PACRA Maintains Instrument Rating of Soneri Bank
|Rating Type||Debt Instrument|
The rating reflects SBL's maintained business profile as the bank managed to hold its system share in deposits (1.8%). Despite YoY volumetric rise in earning assets, mainly on account of surge in investment portfolio, the spreads came under pressure – a phenomenon witnessed industry-wide on the back of lower prevailing interest rates. The management strives to reduce costs of funds through mobilization of current deposits; material progress remains to be seen. The management’s strategy incorporates increase in advances; however, the bank remains cautious towards private sector lending. Hence, net advances witnessed shrinkage during 9MCY16. Fresh accretion in NPLs is limited. Thus asset quality was largely maintained. Deposits grew by 9%; however, concentration in top-20 depositors inched up, warranting management’s attention. The bank maintained sound liquidity and good risk absorption capacity. The overall CAR has come down to 15% at end-Sep16 (end- Sep15: ~17%), a factor of rise in risk weighted assets. As part of strategy, the management intends to increase the proportion of high-quality assets in its overall mix. While it may compromise bottom-line performance, it is likely to have a positive impact on CAR.
The rating is dependent on the bank's ability to maintain its market position in the industry while strengthening its overall risk profile. Bringing efficiency in overall operational structure is important to rationalize costs. In comparative landscape, adding granularity to core operations - deposits and advances - is critical. Meanwhile, increase in system share would be ratings positive.
SBL, established in 1991, operates with a network of 281 branches across the country. Feerasta family, owners of the Rupali group, holds the controlling stake (58%) through three trusts and individuals. The eight-member BoD, with diversified experience, comprises two nominees of Feerasta family, three independent directors, two NIT representatives, and the CEO. Mr. Aftab Manzoor, CEO since 2011, is a seasoned banker. He is assisted by an experienced management team.

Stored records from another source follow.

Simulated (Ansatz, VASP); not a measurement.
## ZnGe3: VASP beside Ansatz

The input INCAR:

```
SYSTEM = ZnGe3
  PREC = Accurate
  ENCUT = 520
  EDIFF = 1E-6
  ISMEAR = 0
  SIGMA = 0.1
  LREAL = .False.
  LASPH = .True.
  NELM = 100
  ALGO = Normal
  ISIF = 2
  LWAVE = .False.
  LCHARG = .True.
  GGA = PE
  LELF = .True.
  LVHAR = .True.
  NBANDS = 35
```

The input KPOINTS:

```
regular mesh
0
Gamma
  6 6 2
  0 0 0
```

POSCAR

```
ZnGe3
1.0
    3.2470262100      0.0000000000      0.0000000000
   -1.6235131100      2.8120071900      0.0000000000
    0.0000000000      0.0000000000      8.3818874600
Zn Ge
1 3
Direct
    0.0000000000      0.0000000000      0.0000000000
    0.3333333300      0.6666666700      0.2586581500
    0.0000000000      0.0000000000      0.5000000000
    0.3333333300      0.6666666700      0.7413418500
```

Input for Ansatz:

SBL issued its 2nd unsecured, subordinated, and listed TFCs of PKR 3,000mln in July 2015 to enhance cushion in capital adequacy. The tenor of the instrument is eight years ending in 2023. Profit rate is based on 6M-KIBOR Plus 135bps p.a. payable semi-annually in arrears. Major principal repayment (99.7%) would be in bullet form at maturity in Jul-23 (96th month). SBL retains the call option on the instrument, which may be exercised, in part or full, after five years (Jul-20) of issue, subject to SBP's approval. The issue carries a lock-in clause and is also subject to loss absorbency. Keeping in view the projections, cushion to loss absorbency is expected to remain comfortable.